In 2017, we embarked on a journey through the gospel of Mark to get a new glimpse at “the Jesus life.” Two main themes have risen to the top:
Jesus advocates for the poor, confronts and casts out evil, tells the truth about systemic corruption, practices peacemaking between segregated groups, heals the sick, and feeds the hungry.
Jesus retreats regularly, practices Sabbath rest, prays all night, attends the synagogue, encourages fasting, and never hurries.
And we have a long way to go. And so do we. (Let the reader understand).
I’m tempted to just leave it at that, because you are smart and you probably see it, but can we just stop for a second and reflect: what are evangelicals1 most suspicious about?
Well, ironically, we tend to get suspicious of a little too much talk about justice and spirituality.2 In other words, we are suspicious of the Jesus life! We see justice and spirituality as slippery slopes to liberalism or mysticism rather than as hills to Calvary. Really, it’s not remotely complicated why so many young people (like myself) are interested in Jesus but want nothing to do with a church that has spiritualized justice. It’s because most Christians can’t see the hypocrisy of this. And if we can, we are typically unwilling to actually do much about it other than shrug or maybe get defensive.
But this isn’t an article to induce hand-wringing. “Let’s get out there and do more!” No. As a church we have actually been practicing doing less this year…
(how’s that going, by the way?)
…so that we might actually create some margin for the Spirit to do something in our midst. So that we might actually notice when he does and jump in. But are we prepared for what that might look like? Are we open to it looking like nothing we’ve ever seen before in our church experience?
Still reeling from Charlottesville, Pastor Jake K. walked into the office Monday after spending time with Jill Lorentz and Jan Villott (get to know them if you don’t!). They had spent the afternoon watching well over forty impoverished families get unjustly evicted from their homes in Pleasanton(!). This effectively ended VCC’s Stability Ministry. Jake was visibly angry, as he should have been—he probably looked the way Jesus did when the Pharisees tried to prevent the healing of the man with the withered hand.

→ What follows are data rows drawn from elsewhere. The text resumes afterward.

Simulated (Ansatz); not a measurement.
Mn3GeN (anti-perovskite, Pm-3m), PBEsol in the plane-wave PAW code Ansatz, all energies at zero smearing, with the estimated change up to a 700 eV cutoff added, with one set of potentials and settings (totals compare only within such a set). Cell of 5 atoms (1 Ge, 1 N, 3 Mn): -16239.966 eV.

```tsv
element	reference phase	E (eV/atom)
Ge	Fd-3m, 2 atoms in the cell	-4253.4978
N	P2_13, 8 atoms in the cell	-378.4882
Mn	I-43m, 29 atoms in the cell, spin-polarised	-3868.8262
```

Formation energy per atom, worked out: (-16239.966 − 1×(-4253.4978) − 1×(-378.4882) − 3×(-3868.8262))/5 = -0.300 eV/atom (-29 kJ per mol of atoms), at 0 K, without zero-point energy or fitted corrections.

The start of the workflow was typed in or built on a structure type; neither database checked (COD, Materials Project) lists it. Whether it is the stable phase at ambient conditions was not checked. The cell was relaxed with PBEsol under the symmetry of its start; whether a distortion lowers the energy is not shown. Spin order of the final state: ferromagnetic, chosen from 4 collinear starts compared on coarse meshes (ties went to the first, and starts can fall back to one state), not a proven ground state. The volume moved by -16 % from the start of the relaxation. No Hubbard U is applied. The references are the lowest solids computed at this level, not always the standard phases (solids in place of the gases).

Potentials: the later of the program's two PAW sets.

We were dejected. We talked about the hopelessness and invisibility of it all: Why does this sort of thing never come up at church? Why did so much of this advocacy work fall upon the shoulders of only two or three women? What can we do?
And then it hit me.
This. This stress. This pain. This is why Jesus retreated, this is why he rested, this is why he prayed all night, this is why he went to church, and the rest of it. This is the why of spirituality: to give us, in Dr. King’s words, the “strength to love,” the strength to keep seeking justice (Cornel West once said that justice is what love looks like in public. How good is that?). Because human anger does not just naturally produce God’s justice.3 So justice is not merely hard; it is impossible. Without the practices of grace, we will flame out and fall into despair or else become jaded, judgmental, or even violent in our quest for justice. This is why Jesus insisted that with God, nothing is impossible. God not only does the impossible work of changing hard and hate-filled hearts, he trains us for it. I hope Charlottesville woke you up to how desperately the church needs to wake up to our true calling to train people to nonviolently seek first the justice of God’s kingdom4.
So here’s the warning: may God forbid that we only pursue half of the Jesus life.5 The Jesus life is eternal. But you can’t cut eternity in half! Half of the Jesus life is death. Half of the Jesus life is religiosity in the sanctuary while the poor are evicted and starve down the street. It’s what caused prophets like Amos and Isaiah (and Jesus) to blow gaskets.
Let’s pursue the whole Jesus life. Wholeness is holiness. Let’s listen to our flesh and blood neighbors, let’s listen to the cries of the poor, and let’s listen to the compassion in our guts (as Sid pointed out, the emotion most consistently ascribed to Jesus). God put that there for a reason, and Jesus teaches us how to let it flower, how to put flesh on it.6 More than that, Jesus is the love of God taking on flesh and going public. Jesus is the justice of God.7 And we can be too.8
None of us can pursue the Jesus life alone. We cannot pursue justice alone. It is an every member mission!
*Jill Lorentz will be providing a more detailed update on the Stability Ministry in the coming weeks*
- And Valley Community Church would fall under the umbrella of evangelicalism.
- Select issues such as abortion mostly notwithstanding.
- James 1:20
- Matthew 6:33
- Or as Pastor Heath put it better on Sunday, “Watch out for a crossless discipleship.”
- That’s what the Sermon on the Mount (Matthew 5-7) is all about.